In United Ass'n of Journeymen and Apprentices of Plumbing and Pipefitting Industry of U.S. and Canada v. Herb Phillips Plumbing Heating of Bay City, Inc., 947 F.2d 946 (Table) (6th Cir. 1991), the appellate court addressed the question of whether the requirement of a written agreement "can be satisfied by a written collective bargaining agreement signed on behalf of a construction industry employer by a contractors association which, although authorized to take such action for the employer, is not shown to have been authorized in writing." Id. at *1. Herb Phillips involved a company which was a member of a multi-employer bargaining association. The association negotiated a CBA, which its membership ratified. Attached to the CBA were assent forms designed for signature by individual employers, which the defendant never signed. The presidents of the union and the association testified that it was their understanding that these forms were for nonmembers of the association, and that members were not expected to sign assent forms. Id. The defendant made payments in accordance with the CBA for a time, but later ceased to do so. Upon being sued, it argued that Merrimen stood for the proposition that "under § 302 an employer cannot be bound by the trust fund contribution provisions of a collective bargaining agreement unless the employer itself has put its signature to a written instrument indicating an intent to be so bound." Id. The appellate court disagreed, finding that the defendant had made the association its agent for collective bargaining, and that under the ordinary principles of agency law it was bound by whatever written contract the association had entered into.

Finally, in National Leadburners Health and Welfare Fund v. O. G. Kelley Co., Inc., 129 F.3d 372 (6th Cir. 1997), the appellate court was confronted with another employer which had ceded its collective bargaining rights to a multi-employer association, and which had not signed the CBA itself. Its opinion stated the question succinctly:

This case requires us to decide whether the "written agreement" required by § 302 requires that the employer be a signatory to the agreement or whether an employer may be bound to a § 302 written agreement without actually being a signatory to the agreement, that is, may an employer delegate the authority to sign onto a "written agreement" for purposes of § 302?
Id. at 374. The National Leadburners court, approaching the question from a different angle than the panel in Herb Phillips, found that the "written agreement" requirement was only intended to ensure that trust fund contributions were properly directed — that is, that the terms of the contribution agreement would be definite and certain. The statute did not require that the employer sign this agreement: "No conflict with the legislative purpose is implicated in reading the "written agreement" requirement to be devoid of a[n] employer signature requirement; setting the agreement down in writing offers the intended protection." Id. at 375. Moreover, it was sufficient that only an industry association bargaining on behalf of an employer had signed the "written agreement". Id., citing O'Hare v. General Marine Transport Corp., 740 F.2d 160, 172-72 (2d Cir. 1984). See also Bowers v. Transportacion Maritima Mexicana, S.A., 901 F.2d 258, 261-62 (2d Cir. 1990). Limiting Merrimen, the National Leadburners court noted that, in that case, the employer indisputably had not adopted or promised to adopt the agreement in any sort of writing, and the contract at issue had explicitly required a signature by the employer in order to bind it. Id. at 374-375.
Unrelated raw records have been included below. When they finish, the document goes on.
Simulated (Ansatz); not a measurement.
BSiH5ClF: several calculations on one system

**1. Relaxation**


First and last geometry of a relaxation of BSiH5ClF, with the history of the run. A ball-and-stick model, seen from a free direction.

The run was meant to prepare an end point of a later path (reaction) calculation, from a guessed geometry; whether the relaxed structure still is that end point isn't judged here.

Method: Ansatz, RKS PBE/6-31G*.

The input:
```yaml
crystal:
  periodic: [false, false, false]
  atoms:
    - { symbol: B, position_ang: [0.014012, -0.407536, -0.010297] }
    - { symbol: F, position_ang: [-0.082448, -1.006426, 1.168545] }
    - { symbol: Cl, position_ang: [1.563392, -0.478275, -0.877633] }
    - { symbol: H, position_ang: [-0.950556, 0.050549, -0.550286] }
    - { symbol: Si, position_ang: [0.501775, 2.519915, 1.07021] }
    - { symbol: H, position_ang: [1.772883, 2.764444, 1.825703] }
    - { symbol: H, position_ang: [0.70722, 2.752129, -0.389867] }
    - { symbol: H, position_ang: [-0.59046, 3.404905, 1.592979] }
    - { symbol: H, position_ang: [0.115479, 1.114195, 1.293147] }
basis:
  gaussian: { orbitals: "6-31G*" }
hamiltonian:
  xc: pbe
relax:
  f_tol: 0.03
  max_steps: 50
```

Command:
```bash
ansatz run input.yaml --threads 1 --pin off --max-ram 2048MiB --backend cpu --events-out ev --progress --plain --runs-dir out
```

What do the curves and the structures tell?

This court, in its earlier order, essentially followed the analysis of Herb Phillips, finding, as quoted above, that Defendant had assigned away its collective bargaining rights and thus became bound by other agreements entered into by its agent, the Columbus Association. Defendant now is arguing, essentially, that the Court should follow Merrimen, and find that the 45/55 CBA by its express contractual provisions mandated that nonmembers of the Columbus Association could be bound only "upon signing a copy of the Agreement." It states that contracts should be interpreted in a way that renders all provisions meaningful and not mere surplusage. Therefore, since Defendant never signed the later CBAs, "the contracts cannot be given effect, regardless of whether bargaining rights were assigned to the Columbus Association." (Doc. 41 at 6.)

The result that Defendant urges, however, would have the effect of rendering other parts of the 1995-1998 45/55 CBA meaningless. A collective bargaining agreement's terms must be construed so as to render none nugatory. Where ambiguities exist, the court may look to other words and phrases in the collective bargaining agreement for guidance. Maurer v. Joy Technologies, Inc., 212 F.3d 907, 915 (6th Cir. 2000). Both the 1995-1998 45/55 CBA which Defendant agrees it signed, as well as the later ones which it did not, contained language providing a mechanism for the Columbus Association to negotiate on behalf of nonmembers. See, e.g., Doc. 20-10 at 3 (union to negotiate no other agreement with nonmembers without notice to the association; association to bargain for members who have assigned bargaining rights to the association), 7 (automatic appointment of association by nonmembers as bargaining agent in absence of notice otherwise); parallel provisions at Doc. 20-11 at 2, 5; Doc. 20-12 at 3, 9.

The Court cannot ignore the explicitly defined mechanism in these contracts for the assignment of collective bargaining rights. The CBA that Defendant signed provided that, absent notice of termination, Defendant would be deemed to have appointed the Columbus Association its "agent for collective bargaining and agreement entered into between the Union and said Association(s)." (Doc. 20-10 at 7, emphasis added.) Under Herb Phillips, therefore, Defendant is deemed to have agreed to whatever contract the Columbus Association agreed to; under National Leadburners, this agreement was enough and Defendant's explicit signature on the later CBAs was not necessary. The introductory provision that the CBA could extend to nonmembers was satisfied when Defendant's agent, the Columbus Association, signed it. Under the original Agreement of Non-Members of the Association, whereby nonmember Defendant became bound to the 1995-1998 CBA, the signatory agreed "to accept and be bound by all the terms and provisions of said agreement". (Doc. 20-10 at 20, emphasis added.) Those terms and provisions included a mechanism whereby, unless Defendant were to take steps to prevent it from happening, Defendant's signature on subsequent CBAs would not be required thereafter to bind it. Defendant did not withdraw its collective bargaining rights until much later; it thereby became bound by the 2004-2007 and 2007-2012 CBAs with Locals 45 and 55.

Defendant also argues that, even if it had assigned its collective bargaining rights to the Columbus Association in the 1995-1998 45/55 CBA, Local 45/55's course of dealing indicated that it typically ignored those rights and entered into separate agreements with employers anyway. (Doc. 41 at 12.) Specifically, it has attached to its summary judgment copies of Agreements of Non-Members of the Association signed by ten employers which, it asserts, demonstrate that Locals 45/55 frequently entered into subsequent CBAs directly with employers instead of relying upon those employers' assignments of collective bargaining rights to the Columbus Association. Defendant argues that the provisions of the CBAs automatically assigning collective bargaining rights to the Columbus Association, are in actual practice ignored, and that this provision should not be given effect.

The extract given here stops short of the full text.